Monday, September 27, 2010

Autumn Grasses 10, Artist Zilch



AUTUMN GRASSES

My first little painting on a nine by twelve canvas board was exhausting: Nine by twelve is huge if you chose to use little tiny brushes to paint a subject that you cropped in close to blow up the details, (which is what like to do); there's no bounce at all of course; and even though I added two more primer coats of gesso, the tooth was nil and the paint separated and puddled when it first went on. I needed quite a thick application before I could get it to grip with one stroke followed by a drying session. Luckily it was laundry day.

I bought a dozen of these boards in an effort to standardize the size of my daily drawings/paintings. But unless I employ a palette knife and choose less detailed subjects, they just aren't going to work. The Autumn Grasses in my yard must have grown an inch in the two and a half hours it took me to get what you see. And it's not done.

Aside from needing more sassafrases in the sassafras trees and yellow in the leaves, the whole thing will need varnishing. The tube paint even though thinned with semi-gloss medium is looking dead to me. What's with this cheap surface?
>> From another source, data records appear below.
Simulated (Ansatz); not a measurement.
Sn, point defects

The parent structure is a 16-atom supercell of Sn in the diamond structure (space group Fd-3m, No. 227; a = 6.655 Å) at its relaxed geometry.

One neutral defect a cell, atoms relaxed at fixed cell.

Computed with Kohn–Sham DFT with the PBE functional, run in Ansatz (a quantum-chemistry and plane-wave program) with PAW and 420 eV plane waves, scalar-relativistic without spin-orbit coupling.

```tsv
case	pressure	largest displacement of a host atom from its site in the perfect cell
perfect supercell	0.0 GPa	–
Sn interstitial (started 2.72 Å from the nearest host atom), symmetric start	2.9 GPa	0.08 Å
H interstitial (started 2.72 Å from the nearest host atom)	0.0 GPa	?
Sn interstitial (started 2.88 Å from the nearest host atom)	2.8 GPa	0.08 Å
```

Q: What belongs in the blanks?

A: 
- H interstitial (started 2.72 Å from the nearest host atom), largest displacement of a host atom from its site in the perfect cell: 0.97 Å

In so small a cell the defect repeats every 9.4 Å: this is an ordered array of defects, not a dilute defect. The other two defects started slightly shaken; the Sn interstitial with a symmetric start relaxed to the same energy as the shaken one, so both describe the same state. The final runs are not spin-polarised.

The session was a wrestling match and I lost. I came away with magenta on my warm ups, green oxide on my sweater and red in my hair. The little sucker kept flipping off or falling over on my lap if I pounced or stroked too hard.

If I'm going to pursue this size, my big boy easel is definitely out. I have a portable drafting easel somewhere in this house that will do much better. It's table space and enthusiasm I'm lacking.

ON THE BRIGHT SIDE

My canvases finally came; Chocolate Mice is up front for today.

Then, thanks to Agnes, I now know how to be in the picture. Her latest blog clued me in that my camera might just have a self-timer setting-- duh, something I never thought about before. She also said she liked to see the blogger behind the blog, a very clever idea I never got. So, thirty something years older than beautiful Agnes (I'm guessing), here I am as I am--sans fancy fixins, but with a smear of Vasoline on the lens to soften the blow for me, not you.

I'm reading Hugh MacLeod's book Ignore Everybody. It's quite enjoyable since we share philosophies on creativity. In an essay about you don't need a lot of fancy equipment to produce your masterpiece, he used as an example Van Gogh's limited palette. I looked that up this morning. Van Gogh's palette consisted of seven colors: Ochres, (red, yellow,brown);Cobalt Blue;Prussian Blue;Naples Yellow, Sienna then black and white. Simple. Great. Food for thought.